Before the Minister moves on, may I ask about the point made by my right hon. Friend the Member for Haltemprice and Howden (Mr Davis) and the hon. Member for Brighton, Pavilion (Caroline Lucas)? The hon. Lady mentioned that there had been no convictions of people on control orders. By supporting the Government today, we will be extending the TPIMs regime by five years. What comfort can the Minister give us that that record of no convictions will be improved by a more thorough prosecution of the evidence and by bringing to trial the people under control orders? Can he say anything to give us some assurance that that system of containment rather than prosecution will change to one of prosecution and bringing to justice rather than one of just containing a problem and leaving people on one side?
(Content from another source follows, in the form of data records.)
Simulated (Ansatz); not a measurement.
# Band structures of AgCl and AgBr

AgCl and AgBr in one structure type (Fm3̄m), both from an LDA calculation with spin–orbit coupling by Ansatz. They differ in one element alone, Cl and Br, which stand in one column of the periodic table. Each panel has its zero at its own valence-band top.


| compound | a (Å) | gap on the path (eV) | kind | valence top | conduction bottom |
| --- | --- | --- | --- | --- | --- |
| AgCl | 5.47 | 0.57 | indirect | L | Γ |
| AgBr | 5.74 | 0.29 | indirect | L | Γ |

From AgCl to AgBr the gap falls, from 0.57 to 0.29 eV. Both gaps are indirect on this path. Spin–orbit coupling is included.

I would point my hon. Friend in the direction of the Bill’s provisions, which clearly underline our desire to prosecute people when the evidence is available. That is part and parcel of the additional investigative capabilities intended to be available to the police and the security services. I believe that this approach will contribute to our being able to achieve the sorts of steps that he is advocating in terms of seeking to prosecute where there is admissible evidence that could be brought before the courts.
I deal now with some of the other issues raised in this useful and constructive debate, which has been a symbol of some of the other consideration of the Bill. My hon. Friend the Member for Cambridge raised the issue of Libya and he will doubtless have heard clearly the comments made by the Prime Minister during the statement preceding this debate. It is the Government’s long-standing policy not to comment on intelligence matters, but I can make it absolutely clear that the Government’s clear policy is not to participate in, solicit, encourage or condone the use of torture or inhumane or degrading treatment for any purpose.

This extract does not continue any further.